Reputation: 23
for element in f:
galcode_scan = re.search(ur'blah\.blah\.blah\(\'\w{5,10}', element)
If I try to perform re.sub and remove the blahs with something else and keep the last bit, the \w{5,10} becomes literal. How do I retain the characters that are taken up by that chunk of the regular expression?
EDIT:
Here is the complete code
for element in f:
galcode_scan = re.search(ur'Imgur\.Util\.triggerView\(\'\w{5,10}', element)

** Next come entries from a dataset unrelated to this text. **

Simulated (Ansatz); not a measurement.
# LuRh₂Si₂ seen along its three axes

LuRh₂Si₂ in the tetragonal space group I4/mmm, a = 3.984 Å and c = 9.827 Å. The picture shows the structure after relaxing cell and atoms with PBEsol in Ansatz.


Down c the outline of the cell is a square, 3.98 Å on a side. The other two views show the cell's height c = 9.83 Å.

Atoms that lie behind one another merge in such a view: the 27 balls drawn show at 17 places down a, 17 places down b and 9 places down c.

galcode_scan = re.sub(r'Imgur\.Util\.triggerView\(\'\w{5,10}', 'blah\.\w{5,10}', ur"galcode_scan\.\w{5,10}")
print galcode_scan
Upvotes: 1
Views: 1023
Reputation: 91017
You can as well work this way:
import re
element = "Imgur.Util.triggerView('glglgl')"
galcode_scan = re.search(ur'Imgur\.Util\.triggerView\(\'(\w{5,10})\'\)', element)
Now you have a match object which you can furtherly use: with either of
galcode_scan.expand('replacement.\\1')
galcode_scan.expand('replacement.\g<1>')
you get replacement.glglgl
as a result.
This works by applying the replacement string with the captured groups.
Upvotes: 0
Reputation: 4628
You can use positive lookahead ((?=...)
) to not to match when replacing but matching as a whole pattern:
re.sub("blah\.blah\.blah\(\'(?=\w{5,10})", "", "blah.blah.blah('qwertyu")
'qwertyu'
If you want to replace you match, just add it to the replacement parameter:
re.sub("blah\.blah\.blah\(\'(?=\w{5,10})", "pref:", "blah.blah.blah('qwertyu")
'pref:qwertyu'
You can also do it by capturing the pattern ((..)
) and back-referencing it (\1
.. \9
):
re.sub("blah\.blah\.blah\(\'(\w{5,10})", "pref:\\1", "blah.blah.blah('qwertyu")
'pref:qwertyu'
Update
A more precise pattern for the provided exmples:
re.sub("Imgur\.Util\.triggerView'(?=\w{5,10})", "imgurl.com/", "Imgur.Util.triggerView'B1ahblA4")
'imgurl.com/B1ahblA4'
The pattern here is a simple string, so whatever you need to make dynamic you can use a variable for it. For example to use different mappings:
map = {
'Imgur\.Util\.triggerView\'': 'imgurl.com/',
'Example\.Util\.triggerView\'': 'example.com/'
}
items = [
"Imgur.Util.triggerView'B1ahblA4",
"Example.Util.triggerView'FooBar"
]
for item in items:
for old, new in map.iteritems():
pattern = old + '(?=\w{5,10})'
if re.match(pattern, item):
print re.sub(pattern, new, item)
imgurl.com/B1ahblA4
example.com/FooBar
Upvotes: 1